European coordination is essential to ensure that benefits reach all EU Member States. Countries with an established defence industrial base are best placed to activate productivity gains directly. However, smaller economies can benefit by specialising in upstream segments of European supply chains where they hold comparative advantages. Participation in integrated production networks allows these countries to gain both directly, through supplying advanced intermediate goods, and indirectly, by benefiting from stronger aggregate euro area growth. Building on the universe of European firms can also accelerate the production cycle. 

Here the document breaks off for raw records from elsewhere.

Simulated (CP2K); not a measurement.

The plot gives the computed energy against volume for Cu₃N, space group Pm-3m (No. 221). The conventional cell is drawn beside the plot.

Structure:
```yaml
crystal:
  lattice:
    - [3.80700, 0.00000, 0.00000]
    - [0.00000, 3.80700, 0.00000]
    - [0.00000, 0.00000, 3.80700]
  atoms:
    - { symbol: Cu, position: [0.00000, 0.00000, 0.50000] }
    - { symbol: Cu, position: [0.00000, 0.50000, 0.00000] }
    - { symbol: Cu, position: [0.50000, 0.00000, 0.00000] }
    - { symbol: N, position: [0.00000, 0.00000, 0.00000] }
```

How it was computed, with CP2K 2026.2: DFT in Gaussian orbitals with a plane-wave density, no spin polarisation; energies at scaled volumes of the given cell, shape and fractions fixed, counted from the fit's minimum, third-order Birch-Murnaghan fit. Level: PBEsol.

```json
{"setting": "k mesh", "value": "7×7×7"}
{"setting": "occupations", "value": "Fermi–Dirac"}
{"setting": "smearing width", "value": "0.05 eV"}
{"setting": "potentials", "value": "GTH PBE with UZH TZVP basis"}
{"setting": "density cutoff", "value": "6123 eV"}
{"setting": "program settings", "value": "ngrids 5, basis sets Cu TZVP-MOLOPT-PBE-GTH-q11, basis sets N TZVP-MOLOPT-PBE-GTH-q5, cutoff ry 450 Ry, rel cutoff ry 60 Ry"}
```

Realising these gains requires a European defence industrial policy that integrates supply chains and directs procurement towards innovation. Reducing national fragmentation, increasing competition, and expanding the role of innovative firms are essential steps to strengthening the technological dynamism that underpins productivity spillovers (Kapstein, Ospital, and Wolff, 2026). Procurement requirements explicitly targeting advanced, innovation-intensive capabilities, including dual-use and artificial intelligence-enabled technologies, maximise the growth dividend from higher defence expenditure. Joint R&D programmes extending across borders can generate scale effects that no single EU Member State can achieve alone, as illustrated by the European Defence Fund. Common procurement frameworks such as the European Defence Industry Programme can further strengthen supply chains and reduce unit costs. Common financing instruments such as SAFE can ease national fiscal constraints and reinforce the growth dividend from higher defence expenditure. In this setting, European coordination carries both strategic and fiscal benefits. 

Taken together, these findings reframe the fiscal debate around Europe’s defence build-up. Done well, the effective cost of meeting NATO's 3.5% target is considerably lower than the headline numbers suggest. Done poorly, the macroeconomic channels that could make higher defence spending more fiscally sustainable are largely foregone. The design of Europe's defence build-up is therefore not a second-order implementation detail, but rather one of the central fiscal policy questions of this decade.  

  • 19

    A public good is non-excludable and non-rival in consumption. Defence meets both criteria at the European level: security benefits cannot easily be confined to the country providing them, and one country's security does not diminish another's. For the case for treating defence as a European public good, see Beetsma, Buti, and Nicoli (2024).

Box 2.1

Lessons from past build-ups

Historical experience suggests that the macroeconomic effects of defence build-ups in advanced economies depend on the speed and duration of the expansion, the composition of spending, and the initial macroeconomic and policy environment. Defence spending does not mechanically generate either sustained growth gains or macroeconomic instability. Outcomes vary depending on whether it primarily strains existing capacity, supports innovation-intensive investment, or occurs in economies with ample spare capacity and strong supply-side conditions. This box examines three episodes – the Korean War mobilisation, the Reagan-era build-up, and West German rearmament in the 1950s – which illustrate distinct combinations of inflationary pressures, innovation spillovers, and fiscal dynamics. 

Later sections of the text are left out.